Which is Risker: Hedge Funds or Index Funds?
Veryan Allen, the blogosphere's favorite hedge-fund apologist, spent New Year in Las Vegas. He's quite excited about his slot-machine returns (he won $1000 after putting in $20), which he semi-facetiously describes as "alpha". He does seem serious, however, when he says it's possible to beat the house in roulette - a statement which immediately throws into question his trustworthiness when it comes to everything else he says.
Still, he makes some good points, among them that a passive equity-only long-only investment portfolio can be far underwater for decades:
Short only equity seems to be working quite well so far in 2008 and stock indices in many major developed markets have erased most gains from last year. The S&P 500 is now around 1400 just as it was 12 months ago and in January 2000. Investors don't seem to have received much equity risk premium or been compensated for the volatility despite what the economics textbooks say but then stocks can't read. It could be worse; in Jan 1988 the Japanese Nikkei was at 24,000 and now, 20 years on, it is at 14,000. Prudence mandates acknowledging the possibility of an extended bear market and constructing a portfolio that can grow without the benefit of beta. It just snowed in Baghdad; unlikely things can and do happen.
Allen is a big basher of index funds: how do you know that equities are going to go up? He says it's much smarter "allocate to fund managers with the skill to generate reliable absolute returns". But that's the problem: if you can't even trust a broad asset class like equities to go up over the long term, you certainly can't trust any given fund manager, or group of fund mangers, not to lose your money.

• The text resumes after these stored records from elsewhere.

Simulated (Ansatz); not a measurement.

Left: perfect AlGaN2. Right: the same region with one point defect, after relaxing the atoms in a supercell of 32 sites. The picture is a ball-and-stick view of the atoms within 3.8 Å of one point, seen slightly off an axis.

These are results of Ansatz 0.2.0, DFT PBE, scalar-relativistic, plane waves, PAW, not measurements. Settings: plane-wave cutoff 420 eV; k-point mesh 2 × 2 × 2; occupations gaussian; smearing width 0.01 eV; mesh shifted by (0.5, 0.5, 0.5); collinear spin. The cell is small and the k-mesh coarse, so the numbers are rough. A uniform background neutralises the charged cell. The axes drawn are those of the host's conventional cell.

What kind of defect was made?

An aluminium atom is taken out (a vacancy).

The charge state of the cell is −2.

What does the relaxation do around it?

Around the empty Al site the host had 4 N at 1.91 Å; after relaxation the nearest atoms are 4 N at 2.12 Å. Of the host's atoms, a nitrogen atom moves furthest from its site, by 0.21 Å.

If you're really risk averse, and can't afford to lose money, then there are lots of very safe fixed-income instruments available to you, including federally-insured certificates of deposit. Allen says "there is no edge in beta" and implies that anything can fall in value. Technically, that might be true, but in the real world there are some very safe investments out there with decent and certain positive nominal returns. If you buy-and-hold TIPS, you can even get certain positive real returns.
Beyond the yields available from the US government, there will always be some risk involved in your investing. But I'm far from convinced that the risk is lower in the world of hedge funds than it is in the world of index funds.